Improvement Insights Blog
Cut The Cockleburs for Hassle-Free Living
Six Sigma isn’t just for business. You can use it to make your life more hassle-free. Here’s how: Become the CIO of Your Life.
“Hi, I’m Jay Arthur, author of “Lean Six Sigma Demystified” and the QI Macros [software].
“I used to walk my dog Coco on the High Line Canal that runs for about 73 miles throughout Denver. I’d take her for a walk and she’d go running around, but she’d pick up these cockleburs. A cocklebur plant stands about waist-high, has big broad leaves and it produces these little spiny things about the size of the top of my thumb that has little hooky things all around it. Those little hooky things (Guess what? That’s how they invented Velcro), they’re not very fun when they’re in your dog’s hair, So I would spend 10 minutes (sometimes 15 minutes) getting the cockleburs out of her hair every single day. I said, “Hey, I don’t like this,” so I decided to do something about it.

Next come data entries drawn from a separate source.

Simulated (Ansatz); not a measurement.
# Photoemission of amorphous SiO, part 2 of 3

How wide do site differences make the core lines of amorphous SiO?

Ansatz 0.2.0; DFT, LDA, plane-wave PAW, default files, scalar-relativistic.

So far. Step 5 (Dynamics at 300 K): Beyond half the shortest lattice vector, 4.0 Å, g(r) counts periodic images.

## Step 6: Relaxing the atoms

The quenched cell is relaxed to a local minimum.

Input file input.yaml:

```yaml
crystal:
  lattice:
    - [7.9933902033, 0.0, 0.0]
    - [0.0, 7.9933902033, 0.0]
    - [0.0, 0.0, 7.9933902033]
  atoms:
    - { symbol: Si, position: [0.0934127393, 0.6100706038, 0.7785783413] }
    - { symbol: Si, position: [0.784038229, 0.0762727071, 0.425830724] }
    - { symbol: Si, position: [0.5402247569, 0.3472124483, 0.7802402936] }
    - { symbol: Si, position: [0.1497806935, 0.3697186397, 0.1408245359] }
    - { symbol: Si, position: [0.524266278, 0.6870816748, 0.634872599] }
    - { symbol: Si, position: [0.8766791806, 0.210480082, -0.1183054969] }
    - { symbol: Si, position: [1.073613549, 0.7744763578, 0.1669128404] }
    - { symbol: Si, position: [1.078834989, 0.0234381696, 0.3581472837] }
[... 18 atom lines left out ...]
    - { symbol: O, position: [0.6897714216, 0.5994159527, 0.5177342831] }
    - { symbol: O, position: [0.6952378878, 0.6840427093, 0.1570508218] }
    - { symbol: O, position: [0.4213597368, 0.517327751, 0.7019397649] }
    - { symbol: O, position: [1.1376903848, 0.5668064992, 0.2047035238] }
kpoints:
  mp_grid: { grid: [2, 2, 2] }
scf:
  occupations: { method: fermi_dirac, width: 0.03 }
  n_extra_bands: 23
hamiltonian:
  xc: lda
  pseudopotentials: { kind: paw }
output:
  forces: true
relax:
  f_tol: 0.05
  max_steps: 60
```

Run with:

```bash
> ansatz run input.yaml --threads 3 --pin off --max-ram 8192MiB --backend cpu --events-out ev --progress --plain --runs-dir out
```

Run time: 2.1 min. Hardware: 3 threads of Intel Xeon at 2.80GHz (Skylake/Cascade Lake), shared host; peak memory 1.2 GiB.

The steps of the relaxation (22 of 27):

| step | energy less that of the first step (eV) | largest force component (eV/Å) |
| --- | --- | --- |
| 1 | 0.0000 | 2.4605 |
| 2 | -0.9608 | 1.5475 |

“So I got big old trash bags and my clippers and I went out and systematically, over the course of a week, cut down every cocklebur bush on my mile of the High Line Canal. Guess what? My first year I got like nine bags, and the next year I got six bags, and another year I got three bags, and then the year after that I got one bag, and now I have to get about a half a bag a year because bunny rabbits and coyotes and foxes and other animals keep bringing in new seeds so I have to trim some down. Now what did that do? Well, that… (oh, I can’t even talk) eliminated my daily hassle: pulling all these things out of my dog. So I saved 10 or 15 minutes a day forever… but I also saved 10 or 15 minutes a day for all the other long-haired dog walkers that traverse my mile of the High Line Canal.
“Now, everybody has cockleburs: you may not have a dog, you may not have a canal, you may not have [literal] cockleburs, but everybody has cockleburs in their life. When you have cockleburs in your daily home life or your work life, guess what? It’s sucking up a lot of time and energy that you could devote to something more productive. I’m going to encourage you to notice where the pain points are in your work and how can you reduce your hassle, and that hassle will reduce the hassle of other people. Now, you can’t fix your boss, you can’t fix your subordinates, you can’t fix your suppliers, you can’t fix your customers, but you can take control of what you do.
“It was funny when I was walking along the canal and cutting these things down, people would suspiciously ask me what I was doing because they thought maybe I’d planted marijuana plants on the canal and I was harvesting… No, no, that’s not what I was doing, and then I’d explain my cocklebur theory. When my dad was growing up on a farm in central Illinois, the Chicago mob would come through and actually plant marijuana plants along all of the creeks and you did not want to screw with their crop, obviously. They would come through, and then in the fall all of a sudden it would all be gone, so the mob would come and harvest everything that had been planted… so I can understand why people might be a little concerned about what I was doing. People may be concerned about what you’re doing: trying to clean up the cockleburs in your work life, your home life, but just keep going. Explain to them, “Hey, I’m trying to get rid of this problem.”
“So that’s my Improvement Insight for this week: become the Chief Improvement Officer – the CIO – of your own life, and as you make things more hassle-free, it’ll make things more hassle-free for others, and eventually everything will smooth out and it’ll all become a hassle-free America, a hassle-free world. Grand plans, I know; I sound crazy, but I believe we can do it if we all get on board and just start making improvements. So find the cockleburs in your life and cut them down.”